Why there's more rain, lightning, on weekdays
Scientists at the Goddard Space Flight Center in Greenbelt have been thinking hard about why rainfall and lightning activity in the Southeastern United States tend to peak on weekdays -
particularly between Tuesday and Friday.
Their conclusion is that air pollution is likely to blame. And their chief suspects are particulate emissions of the sort spewed by diesel engines.
Their thinking - not yet fully borne out by their research - is that it's the fine particles in the soot, largely from trucks, that provide growing thunderstorms with more surfaces on which water vapor can condense into droplets. More, smaller droplets allow the thunderstorms to grow higher in the atmosphere. The droplets get colder, release more latent heat before they fall, and help fuel more energetic electrical storms.
The data showing there is more rain and more lightning on weekdays, on average, would seem to fit nicely with the fact that more trucks are on the road from Tuesday through Thursday.
You can read more about their work here, on NASA's very interesting "What on Earth" blog.
(SUN PHOTO/Karl Merton Ferron, 2004)








Comments
Aren't those people in the picture doing something dangerous? That is, they are sitting outside, possibly on metal benches, under trees watching lightning happening in their vicinity. I think the National Weather Service says something like if you can hear the thunder, you're close enough to get struck by the lightning.

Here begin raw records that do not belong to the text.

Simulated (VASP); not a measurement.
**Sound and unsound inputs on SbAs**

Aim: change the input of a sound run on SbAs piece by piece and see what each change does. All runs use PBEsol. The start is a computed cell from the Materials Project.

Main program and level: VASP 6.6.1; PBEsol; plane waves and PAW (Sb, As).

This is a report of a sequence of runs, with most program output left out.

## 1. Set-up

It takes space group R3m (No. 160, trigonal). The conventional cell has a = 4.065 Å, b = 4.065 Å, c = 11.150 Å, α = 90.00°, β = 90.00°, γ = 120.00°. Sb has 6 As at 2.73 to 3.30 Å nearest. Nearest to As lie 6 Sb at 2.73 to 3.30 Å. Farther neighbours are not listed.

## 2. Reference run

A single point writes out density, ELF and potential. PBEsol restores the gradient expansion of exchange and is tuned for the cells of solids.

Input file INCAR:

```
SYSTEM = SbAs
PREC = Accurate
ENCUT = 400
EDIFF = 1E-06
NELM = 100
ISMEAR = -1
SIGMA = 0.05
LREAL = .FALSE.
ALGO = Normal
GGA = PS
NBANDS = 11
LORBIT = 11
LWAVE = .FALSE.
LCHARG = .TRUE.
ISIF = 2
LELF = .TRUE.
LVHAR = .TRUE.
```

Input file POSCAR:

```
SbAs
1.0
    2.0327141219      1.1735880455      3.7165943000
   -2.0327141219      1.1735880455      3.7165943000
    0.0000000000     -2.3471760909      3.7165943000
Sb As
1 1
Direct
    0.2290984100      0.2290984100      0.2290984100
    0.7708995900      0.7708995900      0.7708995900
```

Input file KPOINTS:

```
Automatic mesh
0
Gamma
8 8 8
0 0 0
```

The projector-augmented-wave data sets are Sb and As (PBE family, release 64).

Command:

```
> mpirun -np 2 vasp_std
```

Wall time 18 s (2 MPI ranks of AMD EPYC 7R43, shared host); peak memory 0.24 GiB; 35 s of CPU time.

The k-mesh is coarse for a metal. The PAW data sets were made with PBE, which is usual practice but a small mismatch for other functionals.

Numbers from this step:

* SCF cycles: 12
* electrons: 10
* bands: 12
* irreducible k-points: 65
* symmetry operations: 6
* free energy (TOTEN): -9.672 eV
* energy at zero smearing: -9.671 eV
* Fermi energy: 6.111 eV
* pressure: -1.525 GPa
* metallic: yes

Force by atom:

FR: I'd have to say yes, although I admit I've stood outside admiring lightning displays many times myself. We also play the odds every time we get in our cars, eat oysters or shovel snow. I've done all those things in the last couple of weeks, too.
Posted by: LC | February 22, 2010 9:28 PM
Just to be clear, being in a car is a very safe place to be when there is lightning. Actually driving on roads would be where you would be "playing the odds".